Attracting Attention

I will never forget my visit to New York.

Just before I entered university (many, many years ago…), my parents decided to travel somewhere where we didn’t have relatives we could stay with.

An unprecedented notion based on the cultures I was raised in (Latin and Asian).

We at least did the typical Asian thing and booked a company that would guide us through the city in a bus.

We saw the Statue of Liberty, Wall Street, Central Park, the whole shebang.

One location stood out from the rest for me. I will never forget it.

I was completely overwhelmed by it the second we got off and were told to be back at the pick up spot in a couple hours.

Times Square.

times-square-new-york

The entire place was filled with people, cars, buildings, and loud noises.

Oh, and ads. So. Many. Ads.

It was hard to think and keep up with everyone else zooming past. I swear I was in a different planet.

My family and I stood on a sidewalk and just watched life go by, awestruck and dumbfounded as to where to begin with the few hours we were given.

It was insane.

If the internet were a location you could go visit, I think it would feel like Times Square.

Busy, cramped, loud, and filled to the brim with ads.

How do you attract attention, then, in a world as busy as that? How do you set up the story you want to tell?

With something that marketers like to call, a hook.

Hook

A hook is a movie trailer for your story.

It tells you a little bit about the story but ends at some sort of cliffhanger.

This pulls your audience in, because they want to know what happens next. It makes you want to know more if the story is of interest to you.

It immediately starts separating your audience into the ones that care about the story, and the ones that don’t.

The ones that don’t care were most likely not going to become happy customers anyway so it’s okay. We want to attract the ones with potential to love what we do and tell other people about us.

The hook actively attracts and rejects people.

That’s why it’s so important to get this part right.

In the words of the father of modern advertising, David Ogilvy:

“Five times as many people read the headline as read the body copy. When you have written your headline, you have spent eighty cents out of your dollar.”

David was talking about websites in particular, which is why he calls them headlines. It goes by different names depending on what tool you’re talking about.

Yes I know, marketing is confusing.

Regardless, I like to create hooks by summarizing the entire story I’m going to tell into as few words as possible.

This naturally creates holes in the story, because you can’t possibly fit everything you are going to say in one sentence. Then you can play with the gaps that appear as the natural cliffhangers for your hook.

There’s a hundred different ways you can write a marketing hook, but I’ll highlight three popular methods.

Narrative Hooks

The bread and butter of storytellers.

Movies, TV shows, books. They all start by giving you a hook that emotionally invests you. Usually the opening scene, the first sentence of a book.

Here’s an example of a narrative hook (first sentence) from the book Persuader by Lee Child:

The cop climbed out of his car exactly four minutes before he got shot.

Wait whaaaaat!

This idea can easily be implemented in marketing. Start with a story that leads into the topic you actually want to talk about.

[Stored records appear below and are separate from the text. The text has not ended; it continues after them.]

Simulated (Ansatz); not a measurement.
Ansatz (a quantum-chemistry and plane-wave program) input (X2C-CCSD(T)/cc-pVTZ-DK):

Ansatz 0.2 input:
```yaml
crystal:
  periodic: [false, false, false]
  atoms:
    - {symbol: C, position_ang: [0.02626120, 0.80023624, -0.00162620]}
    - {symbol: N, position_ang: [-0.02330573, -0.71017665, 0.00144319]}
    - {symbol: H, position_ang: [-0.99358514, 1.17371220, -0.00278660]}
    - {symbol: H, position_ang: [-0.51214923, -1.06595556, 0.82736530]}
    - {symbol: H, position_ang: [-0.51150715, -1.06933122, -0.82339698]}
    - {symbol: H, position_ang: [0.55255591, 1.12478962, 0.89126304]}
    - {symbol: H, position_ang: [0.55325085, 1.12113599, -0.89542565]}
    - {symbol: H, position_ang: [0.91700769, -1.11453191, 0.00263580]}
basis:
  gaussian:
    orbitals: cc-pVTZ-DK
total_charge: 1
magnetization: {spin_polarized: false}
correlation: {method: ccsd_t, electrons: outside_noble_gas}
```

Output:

It may not look like it’s related to the business or the product, but the suspense of the story will draw the audience in until you reveal how it’s connected.

  • Last November, Michael was unexpectedly fired from his job as a customer service rep.
  • When his phone rang at 5:00 a.m. on October 1st, James ignored it.

Scroll back up to the top of this page and read the first sentence, and you’ll see this in action.

Research Hooks

Highlight fascinating findings, but not everything. You can show the actual facts or ask questions that lead into talking about said finding.

Always make sure that the information is reliable.

Nothing hurts building relationships more than lying.

  • 85% of people who buy — don’t make a purchase until after 90 days.
  • Can people live without chocolate?

Argument Hooks

Present a bold claim and provide the proof in the story that comes after. Almost like a conversation where you’re telling someone about your opinion on something.

  • 1000 songs in your pocket.
  • The way we do business has fundamentally changed.

See what’s happening? We’re not pushing product information in front of their faces, we’re pulling them in.

A proper hook must give your audience enough context to care about the rest of the story.

We’re promising that the story we’re about to tell is worth the audience’s time. The people that keep reading are now expecting you to fulfill that promise.

You now have the attention of these strangers online, it’s time to do good on the promise and develop a sense of trust in order to retain their attention.